Some purchased lists are gathered without the knowledge of the email contacts, while other lists are populated by individuals that have contacted a company to provide them with specific information.
Purchased lists that are gathered without the knowledge of the email contacts are the worst of any contact list a company could become in possession of. None of the individuals on the list have given any type of permission for your business to contact them, nor will they likely be the target audience of the list purchaser.
Lists composed of contacts with a common purpose are also typically sold by List Brokers, and while they might be more targeted in nature, the contacts still have not given your business the explicit permission to contact them. A common example of this type of purchased list, is when a bride-to-be signs up for “more information” from a wedding planning site that shares it’s email addresses with list brokers. A list broker then compiles a large list of brides-to-be, and sells them to companies that cater to the wedding industry.
If I was you, I would have a Terms of Service where you say you fully comply with CAN-SPAM laws, then point to that when you have someone approach you with this situation again. I have that in my Terms of Service and had 2 clients try it once then offered to pay me more if I could evade it.
I told them $1 per email for spamming was not worth the extra few hundred dollars they were willing to pay.
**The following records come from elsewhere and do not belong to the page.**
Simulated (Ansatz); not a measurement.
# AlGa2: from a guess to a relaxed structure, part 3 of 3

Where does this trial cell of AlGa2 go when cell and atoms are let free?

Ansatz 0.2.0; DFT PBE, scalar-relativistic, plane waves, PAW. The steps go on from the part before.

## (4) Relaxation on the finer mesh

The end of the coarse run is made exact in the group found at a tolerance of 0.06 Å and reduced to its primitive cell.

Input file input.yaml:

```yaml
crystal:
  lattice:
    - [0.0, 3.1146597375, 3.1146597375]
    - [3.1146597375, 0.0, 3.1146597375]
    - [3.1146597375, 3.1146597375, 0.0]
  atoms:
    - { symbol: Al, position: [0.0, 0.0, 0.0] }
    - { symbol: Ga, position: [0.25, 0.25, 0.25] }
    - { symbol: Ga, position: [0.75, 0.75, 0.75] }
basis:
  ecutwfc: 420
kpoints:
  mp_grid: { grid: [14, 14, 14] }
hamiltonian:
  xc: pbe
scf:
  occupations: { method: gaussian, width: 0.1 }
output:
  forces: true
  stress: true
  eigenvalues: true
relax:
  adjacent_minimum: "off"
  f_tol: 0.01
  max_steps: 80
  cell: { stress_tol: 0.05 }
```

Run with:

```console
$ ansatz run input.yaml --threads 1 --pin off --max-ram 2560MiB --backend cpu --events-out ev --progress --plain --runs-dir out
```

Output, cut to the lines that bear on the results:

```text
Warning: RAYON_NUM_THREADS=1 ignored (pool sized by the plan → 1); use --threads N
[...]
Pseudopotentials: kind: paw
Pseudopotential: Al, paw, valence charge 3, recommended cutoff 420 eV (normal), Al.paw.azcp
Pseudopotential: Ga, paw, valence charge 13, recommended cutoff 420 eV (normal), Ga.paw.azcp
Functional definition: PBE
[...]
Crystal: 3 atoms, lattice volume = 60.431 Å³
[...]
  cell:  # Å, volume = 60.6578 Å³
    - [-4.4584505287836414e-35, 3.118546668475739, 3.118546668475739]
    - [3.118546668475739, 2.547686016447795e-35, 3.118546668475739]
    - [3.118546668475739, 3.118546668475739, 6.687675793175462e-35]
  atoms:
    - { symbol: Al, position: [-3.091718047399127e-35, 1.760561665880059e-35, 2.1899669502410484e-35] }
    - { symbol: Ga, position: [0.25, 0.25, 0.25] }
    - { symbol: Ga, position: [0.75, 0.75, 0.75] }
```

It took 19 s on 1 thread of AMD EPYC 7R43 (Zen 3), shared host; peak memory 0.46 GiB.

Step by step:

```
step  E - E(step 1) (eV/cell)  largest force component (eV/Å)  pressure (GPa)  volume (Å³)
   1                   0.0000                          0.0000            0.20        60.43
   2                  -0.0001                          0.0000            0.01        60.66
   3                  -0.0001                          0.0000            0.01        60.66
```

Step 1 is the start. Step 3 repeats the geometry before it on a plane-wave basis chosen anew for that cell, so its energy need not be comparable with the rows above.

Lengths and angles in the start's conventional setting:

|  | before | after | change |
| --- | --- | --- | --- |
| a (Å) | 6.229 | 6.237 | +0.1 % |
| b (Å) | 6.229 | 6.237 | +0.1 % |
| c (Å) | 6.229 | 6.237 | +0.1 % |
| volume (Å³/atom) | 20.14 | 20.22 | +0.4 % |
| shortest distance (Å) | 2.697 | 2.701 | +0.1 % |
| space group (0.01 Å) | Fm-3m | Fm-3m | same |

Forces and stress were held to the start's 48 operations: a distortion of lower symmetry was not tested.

Abiding by the requirements of Can-Spam will keep them from being criminally prosecuted, but it is not enough to keep them from violating the terms of service of any reputable ISP. They may be able to find a provider for a T1 or other connection, to service their own server, who won't care, as long as it doesn't affect their other customers. But if they send bulk email to purchased lists, their IP address will quickly get on block lists, so even if the provider doesn't cut them off right away, they will have a harder and harder time getting their email delivered, even to people who did sign up with them. Unless they use a totally disreputable provider, eventually they will get cut off, when the block lists start blocking adjacent IP addresses.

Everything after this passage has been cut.